Reputation: 53
I'm using SAS to create new variables for a data set. I used this code to create a permanent data set, a temporary data set from the permanent data set, and the new variables:
libname HW4 'C:\Users\johns\Desktop\SAS'; (please note I changed the location name as it contains revealing information)
data work.ldl;
set hw4.ldldat;
delta_LDL = LDL_post - LDL_pre;
if LDL_pre = . then group = "";
else if LDL_pre<100 then group="Pre less than 100";
else if LDL_pre>100 then group="Pre greater than 100";
if LDL_post =. then group ="";
else if LDL_post<100 then group="Post less than 100";
else if LDL_post>100 then group="Post greater than 100";
run; I received this note in the log:
NOTE: Missing values were generated as a result of performing an operation on missing values. Each place is given by: (Number of times) at (Line):(Column). 4 at 4:26
Does this mean that I've done something wrong? Is there something wrong within my code?
Upvotes: 0
Views: 148
Reputation: 21274
No, it's a valid error and if you look at your log at that line number it's likely your delta calculation.
delta_LDL = LDL_post - LDL_pre;
But your IF statements is also accounting for missing, so clearly those values can be missing. SAS is telling you that for the delta calculation, if one value was missing it assigned it to missing. In SAS if you do certain calculations (operators) with missing the result is missing. With some functions, it treats missing as 0.
quick example:
data demo;
x=1;
y=2;
z=.;
a=x+y;
b=x+z;
c=y+z;
output;
a=sum(x, y);
b=sum(x, z);
c=sum(y, z);
output;
run;
title 'Row1 with sum operator, Row2 with sum function';
proc print data=demo;
run;
Row1 with sum operator, Row2 with sum function
Obs x y z a b c
1 1 2 . 3 . .
2 1 2 . 3 1 2
EDIT: You can correct for this in two ways, one is to return the missing and the second is to assume the missing is 0.
Option #1
if nmiss(ldl_post, ldl_pre) > 0 then delta_LDL = LDL_post - LDL_pre;
Option #2
delta_LDL = coalesce(LDL_post, 0) - coalesce(LDL_pre, 0);
Given the context of your question, with cholesterol levels it makes sense to use Option #1.
Upvotes: 0
Reputation: 51566
The NOTE does not necessarily mean that you have done something wrong, but there IS something wrong with your code.
The note is saying that there are 4 observations where either LDL_post
or LDL_pre
is missing and so the result is that Delta_LDL
is missing. You can eliminate the note by changing the code to test if they are missing before making the calculation.

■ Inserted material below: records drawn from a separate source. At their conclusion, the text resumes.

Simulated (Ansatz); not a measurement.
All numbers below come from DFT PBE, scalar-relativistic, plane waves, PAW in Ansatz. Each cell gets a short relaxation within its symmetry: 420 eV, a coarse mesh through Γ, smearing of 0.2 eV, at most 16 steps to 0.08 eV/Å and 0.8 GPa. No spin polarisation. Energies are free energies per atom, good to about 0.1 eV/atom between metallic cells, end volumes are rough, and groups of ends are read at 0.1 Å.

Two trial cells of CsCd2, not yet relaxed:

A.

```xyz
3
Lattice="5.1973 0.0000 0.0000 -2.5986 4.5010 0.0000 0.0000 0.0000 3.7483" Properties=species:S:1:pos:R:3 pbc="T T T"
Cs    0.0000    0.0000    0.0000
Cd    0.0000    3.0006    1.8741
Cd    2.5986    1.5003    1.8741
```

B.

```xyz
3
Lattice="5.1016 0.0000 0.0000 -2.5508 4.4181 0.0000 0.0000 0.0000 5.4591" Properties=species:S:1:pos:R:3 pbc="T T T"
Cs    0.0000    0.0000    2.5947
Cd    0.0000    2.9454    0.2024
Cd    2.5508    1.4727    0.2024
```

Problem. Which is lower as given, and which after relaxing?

The problem with your code is that you are overwriting the calculation of GROUP based on LDL_pre with the value based on LDL_post. Either make two GROUP variables or combine the logic into a single set of IF/ELSE IF/.../ELSE conditions. You also do not assign a value when the LDL value is exactly 100. Make sure to define the length of GROUP before using it. Your current code will cause SAS to define GROUP to have a length of $1 since the first thing you do is assign an empty string to it.
data work.ldl;
set hw4.ldldat;
length delta_LDL 8 group_pre group_post $30 ;
if nmiss(ldl_post,ldl_pre)=0 then delta_LDL = LDL_post - LDL_pre;
if LDL_pre = . then group_pre = "Missing";
else if LDL_pre<=100 then group_pre="Pre less than or equal to 100";
else if LDL_pre>100 then group_pre="Pre greater than 100";
if LDL_post =. then group_post ="Missing";
else if LDL_post<=100 then group_post="Post less than or equal to 100";
else if LDL_post>100 then group_post="Post greater than 100";
run;
Upvotes: 0